Suddenly the mainstream and conservative media press critics are
in agreement — and not just about the shoddy journalism at the
New York Times.
Now that they suspect Hillary Clinton is going down for the
count, they feel emboldened to say it: she is not very nice and
neither is her staff. Imagine. In particular they do not like the
way they have been treated. Tucker Carlson lets
on:
They’re awful to the media: let’s be totally blunt.
They’re awful to the press. They treat the press like enemies.
[Clinton Communication Director] Howard Wolfson’s always calling
around threatening people. Threatening people! News organizations!
They do that! People hate you if you do that. I mean, they’ve
earned the enmity of the press, in my view. They have. I mean, it’s
been hard but they’ve done it.
He is not alone. Dana Millbank of the
Washington Post, who
usually reserves his venom for conservatives, wrote a play-by-play
account of a recent press conference. Describing an angry exchange
between Clinton staffers and the press over the
Drudge
Report published photo of Barack Obama in Somalian garb,
Millbank commented:
The brief moment explained everything about the bitter
relations between Clinton’s campaign and the media: [Campaign
spokesman Phil] Singer taunting the likes of [David] Broder, who
began covering presidential politics two decades before Singer was
born, with a comedy sketch that showed debate moderators fawning
over Obama.
Well, conservatives can laugh heartily that the media has finally
discovered the politics of personal destruction. After years of
training their guns on Republicans, impugning the motives of their
opponents and smearing the gals who Bill Clinton left in his wake,
now the Clintons have really done it. They’ve insulted David
Broder.
THE LIST OF NEW critics of Hillary reads like a who’s who of
liberal pundits. Their criticisms are varied and their tone ranges
from the helpful suggestion of Jonathan Alter that she should exit
the race in high style to Richard Cohen’s more blunt assessment:
“Should Clinton come on strong? Should she go negative? Should she
be upbeat and positive? Here’s my answer: Stop campaigning.”
Fellow Postie Eugene Robinson bristled at the notion
that unfair press coverage was her biggest problem, noting that it
“wasn’t the media that decided she should take for granted all
those states that Barack Obama has been winning.” Even her hometown
columnists Maureen Dowd had to remind Mrs. Clinton of “some truisms
of politics that her husband understands well: Sunny beats gloomy.
Consistency beats flipping. Bedazzling beats begrudging. Confidence
beats whining.”
And in words that could have been penned by any conservative
blogger, Frank Rich wrote, “This is the candidate who keeps telling
us she’s so competent that she’ll be ready to govern from Day 1.

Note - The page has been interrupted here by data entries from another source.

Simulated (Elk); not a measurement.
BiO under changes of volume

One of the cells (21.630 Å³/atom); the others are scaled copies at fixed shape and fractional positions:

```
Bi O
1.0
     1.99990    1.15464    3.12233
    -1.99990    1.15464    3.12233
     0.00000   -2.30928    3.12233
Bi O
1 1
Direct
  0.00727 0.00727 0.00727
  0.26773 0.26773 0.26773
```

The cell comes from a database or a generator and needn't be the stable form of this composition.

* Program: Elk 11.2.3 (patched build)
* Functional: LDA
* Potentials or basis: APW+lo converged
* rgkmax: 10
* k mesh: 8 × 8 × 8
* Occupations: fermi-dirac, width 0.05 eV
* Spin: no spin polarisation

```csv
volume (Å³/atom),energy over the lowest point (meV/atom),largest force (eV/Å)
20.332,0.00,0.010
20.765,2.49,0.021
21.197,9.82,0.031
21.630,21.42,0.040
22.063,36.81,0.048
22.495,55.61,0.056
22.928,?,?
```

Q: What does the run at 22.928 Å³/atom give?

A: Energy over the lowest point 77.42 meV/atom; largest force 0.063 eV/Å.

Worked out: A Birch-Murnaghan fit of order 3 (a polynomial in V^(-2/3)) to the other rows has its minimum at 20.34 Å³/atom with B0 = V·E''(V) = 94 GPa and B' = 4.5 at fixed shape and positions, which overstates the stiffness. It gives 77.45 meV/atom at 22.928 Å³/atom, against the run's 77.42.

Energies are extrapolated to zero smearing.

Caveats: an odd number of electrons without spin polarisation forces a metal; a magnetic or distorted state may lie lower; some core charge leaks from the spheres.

Mrs. Clinton may be right that Mr. Obama has a thin resume, but her
disheveled campaign keeps reminding us that the biggest item on her
thicker resume is the health care task force that was as botched as
her presidential bid.”
THE PUNDITS NOW SEE the object of their great sympathy and
affection, Obama, as the target of what the New York Times
described as a “kitchen sink fusillade” directed against favored
candidate. Suddenly, the Clinton tactics are intolerable, dishonest
and, they hope, inept.
There are some lessons to be learned here, aside from the
obvious confirmation that the press has been enabling the Clintons
in their behavior for years and that this media revolt really must
mean the fall of the Clintons is upon us.
First, much of the reaction is intensely personal. If you treat
people like dirt, they are not going to cut you much slack, at
least once they are reasonably certain you won’t be president. When
the press starts grumbling this week, as they started to do, that
Obama is not as accessible or not as interesting to chat with as
they would like, loud alarm bells should go off in the Obama
camp.
Second, when a hated figure falls from grace there is no one to
break her fall. Many politicians lose and many stories are written
in advance of defeat predicting their demise, but there are few
instances one can recall in which media figures took such delight
in predicting, analyzing and even trying to hasten a politician’s
demise. The closest example: Richard Nixon.
Finally, conservatives should be under no illusions. We are
entering the general election and it would be nice to think that
the media, having thrown Clinton under the bus, will now begin an
exhaustive and probing appraisal of Obama’s record.
With pressure from conservative and new media there will no
doubt be increased scrutiny but the liberal media, having dispensed
with the villainess in their drama now has their prince charming.
If there is a case to be made against him it will be up to John
McCain and conservative media.
The MSM, for now, is done with attacking Democrats.